I was driving my oldest down to stay the night with the grand parents and we had some time to talk. As usually happens, the conversation turned to economics. This happens with surprising frequency when I have time for discussion with the kids. In this case, the issue of government control versus the free market came up. Wanting to present a look at both with an pretty even hand, I chose the Mexican oil boom and subsequent collapse of the Peso.
The first stop on our journey was an example from this case history where government regulation can be helpful. Mexico bet heavily on oil, so much so that there were no production limits. With no production limits in place, producers produced as much oil as they could pump out of the ground. This had the effect of lowering the global price of oil, which harmed every economy that relied on oil as a source of income, but was particularly hard on Mexico which had borrowed to finance their rapid expansion of production capacity.
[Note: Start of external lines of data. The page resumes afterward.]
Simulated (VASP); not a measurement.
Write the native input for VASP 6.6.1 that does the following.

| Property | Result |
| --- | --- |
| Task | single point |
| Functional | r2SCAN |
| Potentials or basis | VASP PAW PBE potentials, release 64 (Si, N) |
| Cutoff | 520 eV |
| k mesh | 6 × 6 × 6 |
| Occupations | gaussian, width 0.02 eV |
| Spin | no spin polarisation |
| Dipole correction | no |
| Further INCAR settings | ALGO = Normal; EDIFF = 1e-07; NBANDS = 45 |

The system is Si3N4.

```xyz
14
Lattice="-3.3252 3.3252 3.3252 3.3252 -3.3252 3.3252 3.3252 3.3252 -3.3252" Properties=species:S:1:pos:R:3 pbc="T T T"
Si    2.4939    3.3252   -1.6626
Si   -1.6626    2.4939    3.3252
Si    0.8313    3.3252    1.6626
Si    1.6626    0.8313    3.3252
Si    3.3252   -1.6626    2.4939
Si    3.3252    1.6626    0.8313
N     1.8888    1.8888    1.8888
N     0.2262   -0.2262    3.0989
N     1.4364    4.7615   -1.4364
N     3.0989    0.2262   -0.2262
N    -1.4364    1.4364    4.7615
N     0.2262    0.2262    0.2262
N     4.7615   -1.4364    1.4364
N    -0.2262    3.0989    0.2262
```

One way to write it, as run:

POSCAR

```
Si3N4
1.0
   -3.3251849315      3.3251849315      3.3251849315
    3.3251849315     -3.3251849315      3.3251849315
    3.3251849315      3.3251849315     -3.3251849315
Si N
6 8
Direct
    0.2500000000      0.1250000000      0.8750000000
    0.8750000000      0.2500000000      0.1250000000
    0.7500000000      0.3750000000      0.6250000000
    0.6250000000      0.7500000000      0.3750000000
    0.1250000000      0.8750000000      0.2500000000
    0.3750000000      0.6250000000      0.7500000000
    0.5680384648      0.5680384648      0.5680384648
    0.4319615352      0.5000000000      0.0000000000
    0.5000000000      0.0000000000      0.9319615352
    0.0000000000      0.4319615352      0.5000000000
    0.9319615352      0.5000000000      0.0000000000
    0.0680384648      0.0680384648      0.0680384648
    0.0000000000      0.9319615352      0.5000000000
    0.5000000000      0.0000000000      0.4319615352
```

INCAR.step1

So in this simplified but accurate example, we can see a need for government regulation.
But, peeling the onion a bit, let us back up and look at what really was happening. Was free market exuberance really to blame for the troubles Mexico faced once the price of oil began to react to the nearly doubled rate of production?
Let's consider the source of the money used to finance the expansion. In this case, Mexico borrowed from other countries. This created a scenario where the value of the currency used in an economy, generally correlated to the GDP of the given economy, was dependent upon the return on investment of the money borrowed that must be repaid in that same currency. Said more simply, the notes Mexico took and promised to repay would be directly affected in terms of value by the ability of the Mexican economy to remain stable. Mexico, under this scenario, had an incentive to weaken their own currency as it would tend to reduce the impact of paying back these loans. For governments, this is no problem except for the fact that it is most certainly a problem for people living under said government trying to live on said currency. When currency values slide, the cost of living goes up.
So, broadly, government intervention was the root cause of the bust that followed the Mexican oil boom. More to the point, government abuse of the power to borrow and then poorly manage things was the root cause. What this helps us to see is the destabilizing influence a government can have on free market activities. Let's suppose Mexico had never borrowed money to finance the expansion of oil production capacity? What limiting factor would have existed on their natural expansion rate? Market Demand. The free market with its ability to self regulate through supply and demand would have prevented both the oil production boom in mexico, which drove oil prices downward globally, and would have prevented the subsequent bust caused by a resulting inability to repay debts, because there would have been no debt.
The full series of mechanical linkages that caused the collapse of the Mexican economy are more detailed and complex than presented here, but as an example of whether we should look to more government regulation or less, this helps give a clear view that some regulation is needed, but usually as a direct result of some other influencing factor, like government subsidies, interest rates set by central banks, or other decisions made outside the natural bounds of the free market.
This is not to say that all decisions made by the free market, collectively, are always good and wise. But the one thing the free market has going for it that no government will ever be able to duplicate is the speed with which the market self corrects and adjusts to new circumstances. It may be very messy, large businesses may go bankrupt, but that is the cost of freedom that must be accepted as a risk factor if we are going to invest in large businesses which we have no real direct control over. So, we can have very little regulation and assured ups and downs, or government regulation and assuredly see wide sweeping unintended consequences affecting huge sectors of the economy across many nations.